The race for the leadership of the opposition Centre Party took a new turn on Thursday when the party’s deputy chairman Tuomo Puumala announced that he was entering the race.
The 30-year-old Puumala said that he had received “hundreds of messages” from around Finland, asking him to join the race. Adding to the pressure was the announcement by the current party chair Mari Kiviniemi that she would not seek another term.
“The message was not left ambiguous. The Centre Party needs to undergo a generational change”, Puumala said.
In Puumala’s view the Centre Party needs to check its ideological course. He feels that one of the biggest questions is to ponder how the Centre Party differs from the National Coalition Party.

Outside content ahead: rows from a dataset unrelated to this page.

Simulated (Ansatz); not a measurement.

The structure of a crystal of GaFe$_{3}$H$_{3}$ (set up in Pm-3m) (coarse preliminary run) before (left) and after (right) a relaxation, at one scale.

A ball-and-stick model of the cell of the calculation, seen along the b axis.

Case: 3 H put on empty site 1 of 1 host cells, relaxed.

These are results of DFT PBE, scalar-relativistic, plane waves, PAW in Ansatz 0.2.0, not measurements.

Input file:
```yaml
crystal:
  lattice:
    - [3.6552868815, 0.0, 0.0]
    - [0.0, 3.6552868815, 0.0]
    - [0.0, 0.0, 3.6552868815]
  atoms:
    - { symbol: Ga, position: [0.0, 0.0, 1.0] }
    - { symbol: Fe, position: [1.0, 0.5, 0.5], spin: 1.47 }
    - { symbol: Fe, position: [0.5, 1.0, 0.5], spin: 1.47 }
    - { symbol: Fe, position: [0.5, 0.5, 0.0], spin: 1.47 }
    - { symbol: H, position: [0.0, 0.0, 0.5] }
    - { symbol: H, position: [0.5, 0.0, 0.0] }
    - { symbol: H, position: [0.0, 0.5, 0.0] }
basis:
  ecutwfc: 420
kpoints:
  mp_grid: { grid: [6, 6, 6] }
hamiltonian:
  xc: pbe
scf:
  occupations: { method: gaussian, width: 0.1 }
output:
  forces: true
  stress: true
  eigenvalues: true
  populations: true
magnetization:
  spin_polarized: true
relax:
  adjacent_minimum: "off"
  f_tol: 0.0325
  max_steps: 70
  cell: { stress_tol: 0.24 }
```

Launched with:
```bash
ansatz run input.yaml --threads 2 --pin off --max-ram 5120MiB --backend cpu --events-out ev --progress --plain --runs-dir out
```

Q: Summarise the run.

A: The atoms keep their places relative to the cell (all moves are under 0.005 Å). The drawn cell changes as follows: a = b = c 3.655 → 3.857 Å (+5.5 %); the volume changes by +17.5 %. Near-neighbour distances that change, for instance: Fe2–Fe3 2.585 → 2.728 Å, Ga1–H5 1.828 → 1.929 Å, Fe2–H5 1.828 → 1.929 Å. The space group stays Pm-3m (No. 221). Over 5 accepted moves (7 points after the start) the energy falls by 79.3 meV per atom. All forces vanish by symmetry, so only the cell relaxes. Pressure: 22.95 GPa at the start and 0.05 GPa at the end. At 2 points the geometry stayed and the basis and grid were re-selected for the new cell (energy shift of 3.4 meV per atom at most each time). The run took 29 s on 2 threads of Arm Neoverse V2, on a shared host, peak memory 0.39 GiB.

“The message from the membership is that some people are constantly falling off the bandwagon. A feeling has emerged that the Centre Party does not listen to this constituency as sensitively as it should. At worst we have looked like a threadbare National Coalition Party.”
Puumala set the Parliamentary elections of 2019 as the party’s main target of this decade.
He also wants to resolve internal disagreements within the party, which he says are mainly about personal relations.
“We need to talk so long and so thoroughly that the white smoke rises.”
Puumala feels that his advantages in the race include his young age (30), and his extensive experience in politics. His political career began at the age of 18 in the Kokkola City Council, which he entered after the elections in 2000, at the same time as Social Democratic Party leader, Minister of Finance Jutta Urpilainen.
“A young age is not an absolute value, but I believe that a young person can get the young generation on the move, and that is what we need. Everyone knows that the Centre Party is greying.”
He also wants to see more women in the party.
The Centre Party will choose a new chair in June. Puumala is challenging veteran party figures Mauri Pekkarinen and Paavo Väyrynen as well as first-term MP Juha Sipilä.